I think system seller is term that needs to be thrown in the bushes. What does it even entail there is no criteria to establish what is or isn't a system seller. Plus the games seen as OMG system seller like Mario 64 and Halo were on consoles that got crushed by systems that supposedly had no system sellers.
Ps4 sales will be up although I don't think by much. Hear lots of talk about Watchdogs and wanting to get a Ps4 to play it. Plus there is MLB that came out. I think 3:1 is a pretty safe bet.
The term System Seller is fine I think the issue is how randomly its applied and defined. Clearly you buy a console to play games, clearly any moderately successful title is to an extent a system seller the question is what factor did it play and at what point does a title become a
notable System Seller (which is what I think most people are using the term for)?
The issue (or some of 'em) is that a lot of people use the term in a very all encompassing way which ignores the many permutations possible - at its simplest it seems to me people use the term thinking the title will ensure success, will sell lots, etc.

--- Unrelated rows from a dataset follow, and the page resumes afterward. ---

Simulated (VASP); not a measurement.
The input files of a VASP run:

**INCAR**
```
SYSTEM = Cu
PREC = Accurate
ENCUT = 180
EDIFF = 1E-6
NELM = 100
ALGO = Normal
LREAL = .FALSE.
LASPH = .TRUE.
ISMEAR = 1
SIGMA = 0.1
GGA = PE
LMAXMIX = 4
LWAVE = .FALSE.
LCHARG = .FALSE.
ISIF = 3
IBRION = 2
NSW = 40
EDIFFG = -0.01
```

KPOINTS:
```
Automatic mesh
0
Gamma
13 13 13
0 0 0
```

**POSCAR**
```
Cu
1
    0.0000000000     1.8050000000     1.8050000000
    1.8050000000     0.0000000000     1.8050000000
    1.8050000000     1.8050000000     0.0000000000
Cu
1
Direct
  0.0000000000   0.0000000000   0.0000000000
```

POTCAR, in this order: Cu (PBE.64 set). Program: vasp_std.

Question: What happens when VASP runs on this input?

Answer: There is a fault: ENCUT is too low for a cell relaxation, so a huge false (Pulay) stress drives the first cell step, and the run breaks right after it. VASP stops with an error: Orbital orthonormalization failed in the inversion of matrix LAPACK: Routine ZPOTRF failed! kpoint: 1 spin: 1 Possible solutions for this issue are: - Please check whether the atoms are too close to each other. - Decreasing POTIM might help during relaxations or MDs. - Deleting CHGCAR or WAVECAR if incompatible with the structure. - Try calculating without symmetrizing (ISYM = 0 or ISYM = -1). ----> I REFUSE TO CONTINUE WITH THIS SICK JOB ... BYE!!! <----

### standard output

Yet as you note Halo and Halo 2 were arguably very notable system sellers for Xbox, yet on their own they couldn't deliver anything like the sales PS2 saw vs Xbox. Wii Sports clearly helped Wii a lot but really I'd say it was the Wii Mote and the experience that sold the Wii big time, Wii Sports was just the most associated title and was packed in a lot. Then there are system sellers that are also multi-platform, essentially helping multiple systems.
Myself I think the big mistake is a lot of people talk about system sellers as the key to success, and exclusives as the key to success. I think the evidence from PS2 generation onwards is that this isn't the case. They help, and can at least help a system get to a respectable level of sales, but I don't think any system seller made PS2 what it was or Wii, it was the timing, the composite whole of the offering and the market perception of those devices. I think we're seeing the same thing right now this gen in terms of how the consoles are performing respective to their library size and supposed "big sellers". Market perception of which console to go with and which is "best" is clearly outweighing individual games and I don't see that changing.
Anyway what was my point? I think basically system seller is okay as a term and valid when thinking about contributing factors for a console but often miss-understood and miss-applied as a term making it nebulous and of lowered worth in many discussion (which is I guess your point to an extent).